As the world is quickly entering an era of accelerating uncertainty, the following views written by two accomplished scholars decades ago look now more pertinent than ever before.



Patricia Buckley Ebrey
The Cambridge Illustrated History of China
Cambridge University Press



"... the story of how China came to be the huge country we know today is one full of drama.  In each period Chinese have made use of what they inherited, but also have come up with new ideas and practices as they have struggled to find meaning or peace, to impose their will or contend with opponents, to survive and thrive, to care for their families and fulfill their duties, in the process creating a society we call China."
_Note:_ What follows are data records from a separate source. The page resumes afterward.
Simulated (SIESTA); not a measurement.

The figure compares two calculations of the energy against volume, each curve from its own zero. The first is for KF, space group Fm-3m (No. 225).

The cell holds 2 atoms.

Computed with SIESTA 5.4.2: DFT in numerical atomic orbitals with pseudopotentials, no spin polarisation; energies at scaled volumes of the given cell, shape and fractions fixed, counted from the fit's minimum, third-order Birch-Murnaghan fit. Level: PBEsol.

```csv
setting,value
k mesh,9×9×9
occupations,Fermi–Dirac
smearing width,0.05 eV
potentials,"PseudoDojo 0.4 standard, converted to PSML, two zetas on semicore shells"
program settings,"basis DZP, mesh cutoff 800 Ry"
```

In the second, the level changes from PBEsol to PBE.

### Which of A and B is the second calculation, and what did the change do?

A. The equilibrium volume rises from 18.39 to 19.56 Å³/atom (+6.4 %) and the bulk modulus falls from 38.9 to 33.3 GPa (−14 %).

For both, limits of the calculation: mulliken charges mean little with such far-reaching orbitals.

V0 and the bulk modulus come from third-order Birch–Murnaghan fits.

Book first published in 1996

John King Fairbank
China: A New History
Harvard University Press



"...... Once the modern revolution in Chinese thought got under way in the 1890s, it became evident that no foreign model could fit the Chinese situation, that many models would be used but none would be adequate, and that the creative Chinese people would have to work out their salvation in their own way.  Having had a unique past, they would have their own unique future. This conclusion, unsettling to many, has now coincided with a further worldwide realization that the species Homo sapiens sapiens (as it has reassuringly itself) is itself endangered.  The twentieth century has already seen more man-made suffering, death, and assault on the environment than all previous centuries combined.  Perhaps the Chinese have finally joined the great outside world just in time to participate in its collapse.  A few observers, less pessimistic, believe that in the end only a survival capacity like that exhibited by the Chinese for three millennia can save us. By taking a fresh, newly informed look at China's long history, at its multichanneled reforms, rebellions, and revolutions and its record of admirable successes and grievous failures in the modern century, we may find the long-term trends and contemporary conditions that will shape China's future and affect our own.